Our youth court specialist Rob Moussalli speaks with students from Winstanley College in Wigan and provides careers advice to those thinking of embarking on a career in Criminal Law. The virtual meeting took place over Microsoft Teams and involved over 20 students who are currently studying law and criminology.
Rob is a specialist youth court solicitor at Burton Copeland and last year featured in a podcast by the Guardian entitled “A Day Inside the Hidden World of Youth Courts”. He was asked to talk to them about life as a criminal solicitor. In particular Rob was asked specifically about youth crime and how the system functions. He said, “It was very enjoyable speaking to the students and trying to give them an idea of what the job is like and how the system works”.
Some of the questions posed by the students and Rob’s answers are as follows:
What is a typical day like?
Overall, my job is extremely interesting and at times exciting. It can be very unpredictable and also at at times can be stressful.
What impact has austerity had on young offenders?
Austerity has had a negative impact in many ways. Firstly, the most disadvantaged youths have been hit by the cuts to local authority funding due to closure of youth centres, cuts to the education budget and massive cuts to mentoring programmes. This has been mirrored by huge delays in access to CAMHS (Child and Adolescent Mental Health Services) for youths with mental health or behavioural issues. Secondly, the criminal justice system has suffered swingeing cuts leading to cuts in Bail Support programmes, and cuts to YOS (Youth Offending Services). In addition, the cuts to the police budget and increasing use of RUI (Released Under Investigation) has led to massive delays in cases coming to court.
What REALLY is the main sentencing aim for young offenders, and do the sentences work?
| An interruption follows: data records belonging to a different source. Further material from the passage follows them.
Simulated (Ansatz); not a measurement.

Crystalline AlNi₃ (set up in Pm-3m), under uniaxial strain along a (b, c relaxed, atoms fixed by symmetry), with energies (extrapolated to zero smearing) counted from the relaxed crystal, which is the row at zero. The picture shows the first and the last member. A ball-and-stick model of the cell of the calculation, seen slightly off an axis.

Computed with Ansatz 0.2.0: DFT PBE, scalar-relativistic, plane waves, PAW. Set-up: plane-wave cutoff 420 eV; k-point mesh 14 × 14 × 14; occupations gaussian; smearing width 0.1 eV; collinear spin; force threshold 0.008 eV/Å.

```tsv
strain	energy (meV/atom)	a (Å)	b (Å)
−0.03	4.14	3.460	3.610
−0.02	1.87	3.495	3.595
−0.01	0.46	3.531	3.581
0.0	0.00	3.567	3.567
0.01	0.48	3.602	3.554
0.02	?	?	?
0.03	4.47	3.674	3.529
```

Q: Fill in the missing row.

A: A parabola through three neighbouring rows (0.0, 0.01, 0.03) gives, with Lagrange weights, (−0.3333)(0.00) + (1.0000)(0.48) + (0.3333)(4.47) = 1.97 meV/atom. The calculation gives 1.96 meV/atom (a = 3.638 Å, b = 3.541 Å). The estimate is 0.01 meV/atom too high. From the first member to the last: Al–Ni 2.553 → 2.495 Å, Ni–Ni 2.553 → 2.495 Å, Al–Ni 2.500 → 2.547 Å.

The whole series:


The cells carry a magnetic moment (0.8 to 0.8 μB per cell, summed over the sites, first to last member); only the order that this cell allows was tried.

When properly funded the YOS interventions both pre-charge or as sentences can be effective in reducing reoffending. That is after all, the main purpose of the Youth Court. But it is vital that interventions are timely. Many youths are released under investigation for lengthy periods. In most cases it could be anywhere between 6 months – 2 years before their case comes to court. Rapid intervention is sadly now all too rare. It is very difficult for any sentence to be effective when a large period of time has elapsed between the offence and the punishment.
Do you believe in nature or nature?
In my experience that both are very important, but individual circumstances seem to play the biggest role in young people committing offences.
Do you believe there is more education to do to lessen youth offending?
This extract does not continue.